Wheeler said the move is one of several steps being taken to respond to the increase in shootings. He said the city’s Office of Violence Prevention is also working on increased prevention, intervention, education and support for victims and their families.

“I want to be clear. I see what others see; too many people being shot and killed in our community, " he said in a statement. “I am deeply impacted by the loss of life and the trauma plaguing our community.”

Commissioner Jo Ann Hardesty, who successfully pushed for the dismantling of the Gun Violence Reduction Team last summer, said earlier this month that she doesn’t support putting more money into the Police Bureau until there’s further community agreement on how to change policing.

Creating the new team focused on shootings will leave one sergeant and five detectives in the Police Bureau’s assault detail to investigate serious assaults that aren’t related to guns and bias crimes, Sgt. Kevin Allen said.

East Portland residents circulated a petition in recent weeks urging the city to act to protect their communities from gun violence.

“We East Portland Neighbors are writing you to condemn the violence occurring in East Portland and to insist our elected officials show some leadership on this issue immediately,” reads the petition by the group East Portland Neighbors Against Gun Violence.

“We’ve heard conversations all year on how the Gun Violence Response Team needs to be replaced by something more humane and prevention-oriented,” it says. “Meanwhile we sit here night after night in the outer east neighborhoods listening to the roar of hot-rodding vehicles and the popping of gunshots. We’re afraid to leave our houses at night.”

Ann McMullen, of the East Portland Neighbors group, called the Police Bureau’s action a “starting point.”

“I hope that this means victims and their families will be consulted and updated by the police as well as be offered trauma counseling and ultimately obtain some form of justice,” she said.

“But most of this focuses on what happens after the violence occurs which won’t stop the ongoing violence,” she added, unless the police are successful in identifying the suspected repeat shooters.

The Hazelwood Neighborhood Association board and all of the residents who signed the petition want elected officials and the police to hold virtual town halls in East Portland to address many of their ongoing questions about the recent violence, McMullen said.

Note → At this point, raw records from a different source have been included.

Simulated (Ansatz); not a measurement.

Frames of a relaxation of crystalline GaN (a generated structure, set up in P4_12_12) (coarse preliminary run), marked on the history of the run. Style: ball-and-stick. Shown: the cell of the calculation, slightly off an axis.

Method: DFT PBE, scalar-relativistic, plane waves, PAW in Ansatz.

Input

Multnomah County Sheriff’s Capt. Derrick Peterson, who is president of the Northwest chapter of the National Organization of Black Law Enforcement Executives known as NOBLE, said the group is concerned about the disproportionate amount of violence affecting people of color. He said he supports the Police Bureau’s decision to restructure a team of officers aimed at reducing gun violence.

“NOBLE believes there is a correlation between the increase of gun violence with the defunding of the Portland Police Bureau and the disbanding of (the bureau’s) Gun Violence Reduction Team,” Peterson said in a statement.